An extendable output function (XOF) is defined as a variable-length hash function on a message in which the output can be extended to any desired length.
At a minimum an XOF needs to support the following pseudo-code
xof = xof.new();
xof.absorb(bytes1);
xof.absorb(bytes2);
xof.finalize();
out1 = xof.squeeze(10);
out2 = xof.squeeze(1000);
The current OpenSSL implementation of XOF only supports a single call to squeeze. The assumption exists in both the high level call to EVP_DigestFinalXOF() as well as in the lower level SHA3_squeeze() operation (Of which there is a generic c version, as well as assembler code for different platforms).

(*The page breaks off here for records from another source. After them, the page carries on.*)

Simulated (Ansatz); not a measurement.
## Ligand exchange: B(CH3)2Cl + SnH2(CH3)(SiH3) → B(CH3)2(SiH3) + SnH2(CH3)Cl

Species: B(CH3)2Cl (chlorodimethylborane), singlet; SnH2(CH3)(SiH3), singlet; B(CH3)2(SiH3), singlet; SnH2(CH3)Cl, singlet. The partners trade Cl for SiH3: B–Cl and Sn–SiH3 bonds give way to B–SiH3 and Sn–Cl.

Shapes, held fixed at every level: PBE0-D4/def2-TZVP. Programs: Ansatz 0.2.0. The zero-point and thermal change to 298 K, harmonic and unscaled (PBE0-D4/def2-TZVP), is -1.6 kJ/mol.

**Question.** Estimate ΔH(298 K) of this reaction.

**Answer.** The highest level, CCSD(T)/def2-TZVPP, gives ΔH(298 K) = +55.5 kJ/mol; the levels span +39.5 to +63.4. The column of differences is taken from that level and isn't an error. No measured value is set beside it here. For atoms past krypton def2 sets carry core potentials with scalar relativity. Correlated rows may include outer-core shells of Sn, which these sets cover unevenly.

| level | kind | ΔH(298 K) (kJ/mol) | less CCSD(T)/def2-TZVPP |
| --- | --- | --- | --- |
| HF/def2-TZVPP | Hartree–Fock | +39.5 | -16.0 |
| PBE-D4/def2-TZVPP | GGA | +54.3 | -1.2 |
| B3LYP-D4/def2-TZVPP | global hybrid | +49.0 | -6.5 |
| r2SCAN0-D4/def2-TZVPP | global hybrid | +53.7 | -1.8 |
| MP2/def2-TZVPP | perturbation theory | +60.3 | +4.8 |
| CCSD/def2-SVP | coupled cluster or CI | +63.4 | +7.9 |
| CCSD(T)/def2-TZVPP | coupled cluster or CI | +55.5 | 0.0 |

A decision has to be made as to whether a new API is required, as well as considering how the change may affect existing applications. The changes introduced should have a minimal affect on other related functions that share the same code (e.g SHAKE and SHA3 share functionality). Older providers that have not been updated to support this change should produce an error if a newer core is used that supports multiple squeeze operations.
Currently EVP_DigestFinalXOF() uses a flag to check that it is only invoked once. It returns an error if called more than once. When initially written it also did a reset, but that code was removed as it was deemed to be incorrect.
If we remove the flag check, then the core code will potentially call low level squeeze code in a older provider that does not handle returning correct data for multiple calls. To counter this the provider needs a mechanism to indicate that multiple calls are allowed. This could just be a new gettable flag (having a separate provider function should not be necessary).
Change EVP_DigestFinalXOF(ctx, out, outlen) to handle multiple calls. Possibly have EVP_DigestSqueeze() just as an alias method? Changing the code at this level should be a simple matter of removing the flag check.
Keep EVP_DigestFinalXOF() as a one shot function and create a new API to handle the multi squeeze case e.g.
EVP_DigestSqueeze(ctx, out, outlen).
Create a completely new type e.g. EVP_XOF_MD to implement XOF digests
Currently OpenSSL only uses XOF's which use a sponge construction (which uses the terms absorb and squeeze). There will be other XOF's that do not use the sponge construction such as Blake2.
The proposed API name to use is EVP_DigestSqueeze. The alternate name suggested was EVP_DigestExtract. The terms extract and expand are used by HKDF so I think this name would be confusing.
The digest can be initialized as normal using:
md = EVP_MD_fetch(libctx, "SHAKE256", propq);
ctx = EVP_MD_CTX_new();
EVP_DigestInit_ex2(ctx, md, NULL);
Absorb can be done by multiple calls to:
EVP_DigestUpdate(ctx, in, inlen);
Do we want to have an Alias function?
EVP_DigestAbsorb(ctx, in, inlen);
(The consensus was that this is not required).
The finalize is just done as part of the squeeze operation.
A reset can be done by calling:
EVP_DigestInit_ex2(ctx, NULL, NULL);
The internal state can be copied by calling:
EVP_MD_CTX_copy_ex(ctx, newctx);
The existing one shot squeeze method is:
SHA3_squeeze(uint64_t A[5][5], unsigned char *out, size_t outlen, size_t r)
It contains an opaque object for storing the state B, that can be used to output to B. After every B bits, the state B is updated internally by calling KeccakF1600().
Unless you are using a multiple of B as the B, the function has no way of knowing where to start from if another call to SHA_squeeze() was attempted. The method also avoids doing a final call to KeccakF1600() currently since it was assumed that it was not required for a one shot operation.
Modify the SHA3_squeeze code to accept a input/output parameter to track the position within the state B. See https://github.com/openssl/openssl/pull/13470
Leave SHA3_squeeze() as it is and buffer calls to the SHA3_squeeze() function inside the final. See https://github.com/openssl/openssl/pull/7921
Perform a one-shot squeeze on the original absorbed data and throw away the first part of the output buffer,
An alternative approach to solution 2 is to modify the SHA3_squeeze() slightly so that it can pass in a boolean that handles the call to KeccakF1600() correctly for multiple calls.